The case should be drilled and the cables run into the case before the chassis plate is refitted. Hidden wiring can be achieved by taking the cables through the back of the case and through the wall. If surface wiring is to be used they should be routed through the lower edge of the case.
The controller MUST be connected to the mains with a 3 core cable and the earth connection must be used.
It is recommended that the mains connection is made from a fused spur rather than a switched socket in order to avoid accidental switch off.
The wiring to the door latches should be chosen to avoid voltage drop if the distances are great. If voltage drop is a problem on long cable runs it may be possible to use more than one core in the cable to carry the solenoid pulse connection.

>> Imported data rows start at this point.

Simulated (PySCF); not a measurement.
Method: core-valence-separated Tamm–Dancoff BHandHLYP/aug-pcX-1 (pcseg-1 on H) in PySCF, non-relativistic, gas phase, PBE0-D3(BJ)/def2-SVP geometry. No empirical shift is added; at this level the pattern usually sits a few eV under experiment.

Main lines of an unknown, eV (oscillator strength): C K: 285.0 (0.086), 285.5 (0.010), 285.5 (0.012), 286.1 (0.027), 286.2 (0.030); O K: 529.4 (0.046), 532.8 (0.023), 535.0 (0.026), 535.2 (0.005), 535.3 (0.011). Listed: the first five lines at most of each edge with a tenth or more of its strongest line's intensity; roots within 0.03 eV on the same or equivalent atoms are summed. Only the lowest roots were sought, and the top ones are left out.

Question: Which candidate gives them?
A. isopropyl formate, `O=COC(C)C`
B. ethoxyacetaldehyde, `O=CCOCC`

Although the controller is protected against 'spikes' which may occur when switching inductive loads is it recommended that a reverse biased diode be connected across the load. The diode should be fitted as close to the latch mechanism as possible.
With the circuit board orientated with the 4 way PC connector at the top left side of the PCB the connections (from top to bottom) are...
With the circuit board orientated with the 4 way PC connector at the top left side of the PCB the Access point channel connectors are at the bottom of the PCB. The channel numbers are numbered from left to right 1 to 8.
Each channel has a 6 way connector. From left to right the connections are...
A typical wiring scheme is shown below.
|TYPICAL WIRING CONNECTION DIAGRAM|
|Note 1:||Diagramatic, in reality the switch is a protected FET semiconductor device. The switch is shown in its quiescent (no pulse) state.|
|Note 2:||Orange link is absent if the polarity selection dip switch is 'off'|
Green link is absent if the polarity selection dip switch is 'on'
|Note 3:||We recommend fitting a suitable diode in this position for inductive loads.|
An 8 way DIP switch is fitted to the circuit board. Its purpose is to set the polarity of the output pulse (quiescent hi or quiescent lo). Each switch corresponds to its numbered output channel. In general the switch should be off for 'fail closed' latches and on for 'fail open' latches. Note that channels are individually selected making it possible to mix 'fail open' and 'fail closed' latches in the same installation.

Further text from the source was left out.